You bandage their scraped knees, comfort them when they’re sick and help them build blanket forts in the living room. You’re mother, big sister, playmate and homework-helper to kids you aren’t even related to. You’re one of 1.2 million childcare workers in the U.S., and you know what a challenging, rewarding, sometimes painful adventure caring for other people’s children can be.
If you’ve been in the child care industry for long, you know that when you’re looking for your next nanny position, finding the right family is crucial. They’ll become as much a part of your life as your own family. Finding you next nanny gig is just as much about figuring out whether or not a family is right for you as it is about putting your best foot forward in hopes of getting the job. These tips will help you find the perfect match–and land the position.

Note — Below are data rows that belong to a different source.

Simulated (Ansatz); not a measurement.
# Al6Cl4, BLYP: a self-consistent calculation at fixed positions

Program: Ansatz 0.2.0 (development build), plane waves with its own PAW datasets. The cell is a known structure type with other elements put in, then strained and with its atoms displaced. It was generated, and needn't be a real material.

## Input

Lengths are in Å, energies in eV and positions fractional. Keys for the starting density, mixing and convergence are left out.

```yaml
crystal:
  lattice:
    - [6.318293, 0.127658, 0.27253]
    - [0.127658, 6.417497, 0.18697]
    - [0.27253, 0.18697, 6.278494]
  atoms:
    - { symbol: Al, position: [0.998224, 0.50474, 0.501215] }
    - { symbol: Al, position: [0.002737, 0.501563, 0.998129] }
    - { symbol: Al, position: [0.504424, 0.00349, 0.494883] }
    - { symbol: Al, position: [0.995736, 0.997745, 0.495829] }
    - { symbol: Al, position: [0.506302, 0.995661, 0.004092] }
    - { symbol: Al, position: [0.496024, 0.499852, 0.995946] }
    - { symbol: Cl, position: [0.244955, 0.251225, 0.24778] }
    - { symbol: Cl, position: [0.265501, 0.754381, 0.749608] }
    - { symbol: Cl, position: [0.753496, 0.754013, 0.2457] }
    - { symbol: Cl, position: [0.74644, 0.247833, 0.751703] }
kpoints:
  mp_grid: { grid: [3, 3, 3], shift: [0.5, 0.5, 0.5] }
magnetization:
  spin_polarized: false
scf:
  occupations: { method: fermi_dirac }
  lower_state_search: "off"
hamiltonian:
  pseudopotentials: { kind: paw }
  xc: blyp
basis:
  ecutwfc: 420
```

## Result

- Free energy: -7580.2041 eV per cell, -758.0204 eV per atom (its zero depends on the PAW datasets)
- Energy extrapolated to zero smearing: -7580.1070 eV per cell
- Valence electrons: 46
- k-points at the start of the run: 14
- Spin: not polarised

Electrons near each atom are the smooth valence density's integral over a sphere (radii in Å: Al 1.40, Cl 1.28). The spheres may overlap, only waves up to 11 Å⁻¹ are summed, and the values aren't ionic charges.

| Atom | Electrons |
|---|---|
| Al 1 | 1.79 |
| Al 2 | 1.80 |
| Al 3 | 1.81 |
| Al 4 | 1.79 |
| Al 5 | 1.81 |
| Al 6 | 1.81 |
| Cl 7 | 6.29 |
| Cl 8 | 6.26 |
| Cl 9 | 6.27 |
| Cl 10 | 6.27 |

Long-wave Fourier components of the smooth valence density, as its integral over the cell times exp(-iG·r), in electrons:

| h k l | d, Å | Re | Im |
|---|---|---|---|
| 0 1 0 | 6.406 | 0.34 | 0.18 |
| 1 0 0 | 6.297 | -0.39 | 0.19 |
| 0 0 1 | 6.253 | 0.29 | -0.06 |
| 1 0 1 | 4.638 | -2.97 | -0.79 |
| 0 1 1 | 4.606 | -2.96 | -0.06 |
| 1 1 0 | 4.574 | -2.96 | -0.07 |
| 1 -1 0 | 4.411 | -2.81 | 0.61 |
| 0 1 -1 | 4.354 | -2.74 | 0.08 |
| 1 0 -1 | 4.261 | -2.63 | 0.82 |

1. Update and optimize your resume and CV
When applying for any job, you know that it’s essential to present a professional front. The degree of professionalism might be a bit different for a nanny position, but you still need to have a crisp, polished resume and an up-to-date list of references. According to E-Nanny Source, a nanny resume should include the staples–work experience, education and volunteer experience–as well as a bit more personal information about yourself. A section on your hobbies and favorite activities would make a great addition. Don’t be afraid to include a bit of your personality in your resume and cover letter.
Keep your cover letter brief, but make sure you cover all your bases: the type of position you’re looking for, why you should be considered and, particularly important for a nanny position, motivation for wanting to work with kids. Telling families why you’ve chosen a career in in-home childcare will give them a bit more insight into your personality that will help them make the right choice.
2. Make your job search smarter
First, narrow your search. Sites such as www.job-applications.com and nanny communities like the International Nanny Association can give you a place to start. Then, take the time to really look at the position being offered. Just because a family is willing to hire you doesn’t necessarily mean they’re the right fit, so be selective and make sure you have a clear idea of the family’s expectations before signing on.
3. Conduct an interview of your own
During the interview process, take the time to ask your own questions. If the parent doesn’t ask if you have questions, take the initiative. When the interview is drawing to a close, it’s appropriate to say something like, “Do you mind if I ask a few questions about your family before I go?” Use this chance to get an idea of what a normal day looks like, how the family disciplines their children and what your responsibilities will be. If you’re able to meet the kids or see them in an environment that’s normal for them, you’ll be able to get a better idea of what to expect as their nanny.